As a young engineer (aged 24 or so) one of my first projects was a 8 bit 20 MHz digitizer with a HUGE ADC made by TRW, abt. 1 square cm of silicon, the best one could buy on the open market at that time. I was sooo proud on my contiguous GND plane....

...until an old fart took a Dremel, cut a slot into my plane and S/N went up by 16 dB.

regards, Gerhard

(that does not mean that I endorse the layout that was on the Japanese web site.)
 
As a young engineer (aged 24 or so) one of my first projects was a 8 bit 20 MHz digitizer with a HUGE ADC made by TRW, abt. 1 square cm of silicon, the best one could buy on the open market at that time. I was sooo proud on my contiguous GND plane....

...until an old fart took a Dremel, cut a slot into my plane and S/N went up by 16 dB.

regards, Gerhard

(that does not mean that I endorse the layout that was on the Japanese web site.)

Hello Gerhard,

I would like to ask you a question about the Dremel cut slot. Were there any tracks on the other side of the board that passed over the slot?.

Regards
Arthur
 
Can't afford gold, now.

Gold on Ni barrier does not cost much more than hot air levelled tin
as the thickness is so small that the material cost is close to nothing.

The process was developed because hot air levelled boards are not
flat enough for 0402 and smaller SMD parts. The amount of gold is
so tiny that it cannot really mess up the solder joints.

Still looks good, and after all, HiEnd Audio is bling jewellery in the first place.

Nevertheless, for our boards that are going into space, we have
to strip the gold from transistor and IC leads in a pre-tinning bath
and that step has to be documented and signed.

Semiconductor makers prefer not to have gold in the fab because
it is a potent process poison. Some need it for the metallization
of microwave power transistors where they have huge current
densities. The same goes for Cu metallisation introduced by
IBM and Intel a few years ago. It was a major effort to keep it
in the metal layer.
 
I would like to ask you a question about the Dremel cut slot. Were there any tracks on the other side of the board that passed over the slot?.

There were some digital clock generation and output buffers on the board, but
nothing that crossed through the reference & input amplifier. The ADC was
a huge chip, you can see the the final board in the blurred part of the
third picture in

http://www.hoffmann-hochfrequenz.de/project_gallery/project_gallery.html

Most of the analog stuff was moved into the machined box on the EuroCard below.

Later I put it all on a single card, including the digital signal processing, and
the SNR was even better.

I seriously must update my web site, nothing new since 2005...
 
www.hifisonix.com
Joined 2003
Paid Member
As a young engineer (aged 24 or so) one of my first projects was a 8 bit 20 MHz digitizer with a HUGE ADC made by TRW, abt. 1 square cm of silicon, the best one could buy on the open market at that time. I was sooo proud on my contiguous GND plane....

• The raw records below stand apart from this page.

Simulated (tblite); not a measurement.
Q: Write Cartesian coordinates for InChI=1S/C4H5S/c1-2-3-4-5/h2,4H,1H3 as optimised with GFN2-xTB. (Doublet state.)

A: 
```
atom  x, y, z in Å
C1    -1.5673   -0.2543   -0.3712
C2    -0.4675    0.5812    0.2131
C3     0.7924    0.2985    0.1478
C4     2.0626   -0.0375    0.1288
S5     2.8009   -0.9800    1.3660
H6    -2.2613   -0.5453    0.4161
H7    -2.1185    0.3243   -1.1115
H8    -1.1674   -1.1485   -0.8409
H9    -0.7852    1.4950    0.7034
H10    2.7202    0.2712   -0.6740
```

...until an old fart took a Dremel, cut a slot into my plane and S/N went up by 16 dB.

regards, Gerhard

(that does not mean that I endorse the layout that was on the Japanese web site.)

Hello Gerhard, I know that you can 'slot' a board to get improvements - but then the designer needs to know what they are doing and why. My comment on the CT board was that I saw GP and then lots of top tracks (which spilt the GP in a haphazard way) which simply for the most part negated any GP.
 
Jneutron, I offered you a fax because it is available from me. I have a brand new HP scanner/fax/printer, but only the fax is operating at this time. Some people are more flexible. Scott's graph is adequate.
Yup. And quite well behaved, no discontinuities.

You running a MAC or a PC? When I purchased my combo unit, I ended up calling MAC tech support, there were OS updated needed. No problem afterwards, it does all three.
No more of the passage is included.